Where the Pieces Belong
I have always seen life as a giant puzzle.
Not a journey.
Not a road.
Not a chapter.
A puzzle.
The difference between a real puzzle and life is that a puzzle comes with a picture on the box.
Life doesn’t.
When we open a puzzle, we already know what we are building.
We know where the sky belongs.
Where the trees belong.
Where the water belongs.
Life gives us no such advantage.
The way I see it, we arrive with all the pieces already scattered across the table.
The picture is our life.
The pieces are the people, places, dreams, losses, opportunities, mistakes, and experiences that shape it.
The challenge is not building the picture.
The challenge is figuring out where everything belongs.
Some people arrive at the table with a foundation already started.
Before we are old enough to understand the puzzle, someone else is holding the pieces.
Some people are fortunate enough to have parents who find a few corners, build a few edges, and create enough structure for us to eventually recognize part of the picture.
Others do not.
And while the picture remains the same, the starting point does not.
That foundation matters.
Not because it solves the puzzle.
Because it helps us understand sooner what we are looking at.
When there is no foundation, the first years are often spent doing work that should have already been done.
Finding the corners.
Building the edges.
Creating enough structure to begin.
Perhaps that is why some people seem to find their way sooner than others.
Not because they are smarter.
Not because they are stronger.
Because they were able to begin recognizing the picture earlier.
But eventually the puzzle belongs to all of us.
And that is when things become interesting.
Most of us spend years working on a single section.
A relationship.
A career.
A dream.
A place.
We become so focused on that one corner that we forget how large the picture really is.
And while we are staring at that one section, time continues moving.
Quietly.
Relentlessly.
Unlike puzzle pieces, time cannot be picked up and moved somewhere else.
It cannot be recovered.
It cannot be replaced.
We convince ourselves that this relationship is everything.
That this job is everything.
That this dream is everything.
Meanwhile, the answer may be sitting on the other side of the table, waiting for us to notice it.

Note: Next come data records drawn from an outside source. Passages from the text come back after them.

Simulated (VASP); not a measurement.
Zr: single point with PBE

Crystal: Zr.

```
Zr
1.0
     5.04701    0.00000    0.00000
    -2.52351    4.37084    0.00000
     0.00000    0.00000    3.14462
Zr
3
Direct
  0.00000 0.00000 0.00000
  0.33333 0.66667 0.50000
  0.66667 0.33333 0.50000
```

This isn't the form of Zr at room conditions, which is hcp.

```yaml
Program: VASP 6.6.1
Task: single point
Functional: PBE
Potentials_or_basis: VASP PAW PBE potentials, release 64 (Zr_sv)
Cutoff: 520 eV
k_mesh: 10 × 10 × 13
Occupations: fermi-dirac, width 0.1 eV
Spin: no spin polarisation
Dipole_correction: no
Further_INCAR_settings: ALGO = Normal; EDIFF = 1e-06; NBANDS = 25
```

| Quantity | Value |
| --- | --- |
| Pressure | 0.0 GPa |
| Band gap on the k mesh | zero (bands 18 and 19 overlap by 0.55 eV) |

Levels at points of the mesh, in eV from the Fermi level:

Sometimes we place pieces where we know they don’t belong.
Not forever.
Just for now.
We do it because we are trying to understand the section we are working on.
We step back.
We study the picture.
We imagine possibilities.
Sometimes that temporary piece stays there for years.
Not because it fits.
Because it helps us see.
A relationship.
A city.
A job.
A dream.
Then one day the piece that truly belongs there arrives.
And suddenly everything becomes clearer.
Not because the temporary piece was wrong.
Because it served its purpose.
It helped us recognize the right one when we finally found it.
I don’t think most pieces are wrong.
I think we simply place them in the wrong section.
A person enters our life.
A dream.
A city.
An opportunity.
We know it matters.
We know it belongs somewhere.
We just don’t know where.
Years later, after stepping back and seeing more of the picture, we realize the piece was never wrong.
It was simply waiting for the right place.
A puzzle cannot be solved with your nose pressed against it.
From time to time, you have to step back.
You have to see the entire table.
The pieces you have already placed.
The sections that make sense.
The ones that don’t.
Life is no different.
I think that is why people travel.
Why they sit quietly and think.
Why they change direction.
Why they ask themselves difficult questions.
Not because they are lost.
Because they are trying to see the picture from farther away.
The strange thing is that when I look back ten or twenty years, I can often see connections that were invisible at the time.
The amount of people.
The decisions.
The accidents.
The opportunities.
The losses.
The sheer madness of it all.
At the time, I could only see a few pieces at once.
Looking back, I can see entire sections of the puzzle connecting together.
A person I thought was important was actually helping reveal another section of the picture.
A place I thought was permanent was only helping me reach another destination.
A piece I almost ignored turned out to connect an entire area of the puzzle.
None of it was obvious then.
It only became visible after enough pieces were in place.
Perhaps that is why certain moments feel so familiar.
Not because they have happened before.
Because we have imagined them.
A room.
A place.
A version of ourselves.
Years later we find ourselves standing in that moment and it feels like déjà vu.
Not because the moment is repeating.
Because the picture has finally caught up with something we recognized long ago.
Some pieces arrive as surprises.
Others arrive as recognitions.
A city.
A dream.
A conversation.
A person.
A possibility.
Something that makes us stop and think:
There you are.
I have been expecting you.
The older I get, the less interested I am in judging the pieces.
Less interested in labeling people, places, decisions, and dreams as right or wrong.
The older I get, the more interested I become in understanding where they belong.
Because every piece matters.
Even the temporary ones.
Even the pieces we moved three or four times before finding the right place.
Even the pieces we misunderstood.
Even the ones that seemed unrelated at the time.
They all belong somewhere in the picture.
People often ask if I like puzzles.
I never know how to answer.
I am still trying to solve mine.
And I suspect a few pieces are missing.
Then again, maybe they aren’t missing at all.
Maybe I just haven’t found them yet.